You, of course, might not be that kind of person. You might
be the kind of person who is just full to the brim with a kind of natural
self-confidence that would never allow you to harbour such doubts and, if you
are, well jolly good luck to you. The rest of us mere mortals are plagued with
our own problems, of course, but why on earth should those concern you? You
are, after all, perfect, and everything you do is done in the sure knowledge
that you are right, so that must be simply great…
Meanwhile, back on planet earth, things are afoot. I was
nearly going to say “great things” there, but they seldom are all that great to
be honest. As I look about me bleary-eyed in the dark, harsh cold of another
pre-dawn, I do wonder quite how it has come to pass that pretty much every
decision I have made in my life has led to this moment.
Or this one… Despite everything, time will keep on ticking
away, won’t it…?
Entropy increases, or so they say, and when it comes to my
crumbling little abode they might very well be right, although, as we now have
builders scurrying across the roof tiles from time to time, perhaps we have, at
least, managed to check that, at least temporarily.
Although, almost as a direct reaction to that, and following
the universal law that if you start to put one thing right, another will
naturally start to go wrong (and if they’re now claiming that super-symmetry
may be a lost cause, perhaps they should visit my little exception that proves
the rule…), the plumbing is starting to
show signs of falling apart.
Nowadays it seems to take a good fifteen minutes or so just
to get enough tepid water to fill a bowl to do a little bit of washing up. If you
run the tap long enough, the water will get hot, of course, but only for about
the two seconds it takes to put the bowl underneath the flow. Then it will
immediately revert to it’s normal ice-cold state and reduce the ambient
temperature of the precious cupful of hot water you’ve just managed to collect. After all, why could I possibly ever need more than two seconds worth of hot water anyway...? Oh, yeah... Right...
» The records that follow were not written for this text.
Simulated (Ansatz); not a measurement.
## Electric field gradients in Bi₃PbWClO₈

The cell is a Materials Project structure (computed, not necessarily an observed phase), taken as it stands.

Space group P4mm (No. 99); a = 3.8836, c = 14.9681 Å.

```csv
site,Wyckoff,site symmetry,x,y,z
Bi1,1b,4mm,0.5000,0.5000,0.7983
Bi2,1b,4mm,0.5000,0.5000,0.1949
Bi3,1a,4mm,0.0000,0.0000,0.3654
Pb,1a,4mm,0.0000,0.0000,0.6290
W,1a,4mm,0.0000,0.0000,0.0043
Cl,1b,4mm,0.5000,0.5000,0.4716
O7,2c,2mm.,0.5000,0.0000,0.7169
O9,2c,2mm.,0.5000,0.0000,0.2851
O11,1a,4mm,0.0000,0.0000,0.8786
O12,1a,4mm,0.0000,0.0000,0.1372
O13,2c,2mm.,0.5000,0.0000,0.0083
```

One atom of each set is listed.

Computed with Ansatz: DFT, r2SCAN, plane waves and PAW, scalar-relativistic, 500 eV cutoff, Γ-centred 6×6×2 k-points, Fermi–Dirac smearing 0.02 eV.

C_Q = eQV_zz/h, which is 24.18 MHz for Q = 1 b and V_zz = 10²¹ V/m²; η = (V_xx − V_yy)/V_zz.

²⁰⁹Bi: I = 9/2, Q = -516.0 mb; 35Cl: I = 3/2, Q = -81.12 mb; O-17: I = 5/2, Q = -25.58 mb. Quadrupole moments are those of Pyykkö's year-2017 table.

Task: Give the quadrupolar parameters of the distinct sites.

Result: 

And some people still doubt that the universe is getting
colder…
At the same time, the bullet is bitten, and, whilst one lot
of environmental wastage is happening at one side of the sink, the huge carbon
footprint option of boiling a kettle of water to wash the pots with is taken at
the cold tap which, to stop its incessant dribbling, is jammed so firmly into
the “off” position, that I am unable to turn it and hold the kettle at the same
time and many expletives erupt, especially as I’m still trying to keep one hand
in the “hot” water flow just in case it makes a sudden decision to actually
finally warm up.
The world, it seems, refuses to go quietly.
As I rubbed the sleepydust (or whatever that goo is
really called) out of my eyes the other
morning, I happened at the same time to boot up the television set in order to
catch up on the overnight headlines, and I really couldn’t believe my eyes.
In fact I couldn’t believe them so much that I had to rub them
all over again just to make sure.
Instead of any actual news, instead I got about two minutes
of “Celebrity Up the Jungle” or whatever it’s called, and this was on a channel
that wasn’t even broadcasting the wretched programme.
They had, of course, found a “newsy” angle to justify this
inclusion, as one of our sitting MPs had opted to take part in this televisual
feast rather than doing the job she was being paid for, which gave the wretched
newsbies, in a week when they were already making so much of the news be about
themselves, another excuse to dress up a bit of nonsense on the telly and treat
it as if it was a “proper” news story, thus giving the media yet another
opportunity to aggrandise itself and convince itself of how “important” it must
really be…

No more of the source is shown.